Game Engine Overview, December 28, 2019

Overview & Demo

For the past month I’ve been experimenting with DragonRuby in my spare time, slowly building out a game engine and getting first-hand experience into what goes into making a game engine.

I’m building it in DragonRuby, because I’ve been a Rubyist for 7+ years, it’s designed specifically to be beginner-friendly, and the licensing is straightforward and relatively inexpensive for what it provides.

Here's a quick demo of where it's at so far

Below is an overview of the engine I’m trying to make. The philosophy I’m taking, some of the architectural details, and some of the ways I’ve solved specific problems. Hopefully it’ll be useful if you’re building your own game engine, or are just curious about DragonRuby in general.
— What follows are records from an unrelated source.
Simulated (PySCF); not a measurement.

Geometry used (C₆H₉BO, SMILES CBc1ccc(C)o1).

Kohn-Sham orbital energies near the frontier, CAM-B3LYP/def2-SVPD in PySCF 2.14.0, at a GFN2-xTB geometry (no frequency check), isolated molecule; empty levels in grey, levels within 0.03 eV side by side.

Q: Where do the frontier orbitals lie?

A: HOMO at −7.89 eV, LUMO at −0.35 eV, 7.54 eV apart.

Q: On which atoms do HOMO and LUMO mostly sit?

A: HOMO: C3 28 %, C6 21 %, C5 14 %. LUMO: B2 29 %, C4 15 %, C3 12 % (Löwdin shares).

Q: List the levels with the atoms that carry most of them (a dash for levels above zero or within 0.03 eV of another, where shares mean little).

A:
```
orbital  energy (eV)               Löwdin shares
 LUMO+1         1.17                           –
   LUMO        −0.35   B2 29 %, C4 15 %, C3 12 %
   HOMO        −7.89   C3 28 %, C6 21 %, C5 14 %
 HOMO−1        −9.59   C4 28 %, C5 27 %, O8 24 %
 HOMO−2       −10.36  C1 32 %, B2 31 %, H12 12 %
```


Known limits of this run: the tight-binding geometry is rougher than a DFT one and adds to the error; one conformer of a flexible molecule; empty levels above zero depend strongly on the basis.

What kind of game am I trying to make?

I dunno! Right now I’m just working on the foundation, essential stuff that every game needs. I explain this cavalier attitude below.

Table of Contents


Middleware-centric framework

DragonRuby is really interesting as a framework, because it inverts a lot of traditional expectations for a game engine. It only provides the bare essentials for rendering a program on a screen, and you the code what you need, as you need it.

This makes it freeform and super exciting to play with (just like Ruby itself!). I’ve described it as being similar to the early 2000s, when the Web’s specs were small enough that you could feasibly write your own browser.

I feel this section From my DragonRuby guide summarizes it best:

Okay, so how do I make a pretty game in DragonRuby? Sprites are the answer to everything, followed by labels. The other rendering primitives (solids & lines) are only useful from a debugging standpoint. DragonRuby’s design philosophy is:

  • Use a separate workflow to generate the assets you need for the game (eg: sprites & sounds)
  • Reference all those assets inside your DragonRuby code
  • Use DragonRuby as the “glue”. It’s a framework, and will handle rendering the game, giving you simple helpers you can chain together

Since this is a hobby for me, I want it to be fun to build out a game over time. So I’m using proven, high-quality open-source (or low-cost) middleware for a lot of the asset generation and game’s details, and then writing DragonRuby code that ties all the assets together.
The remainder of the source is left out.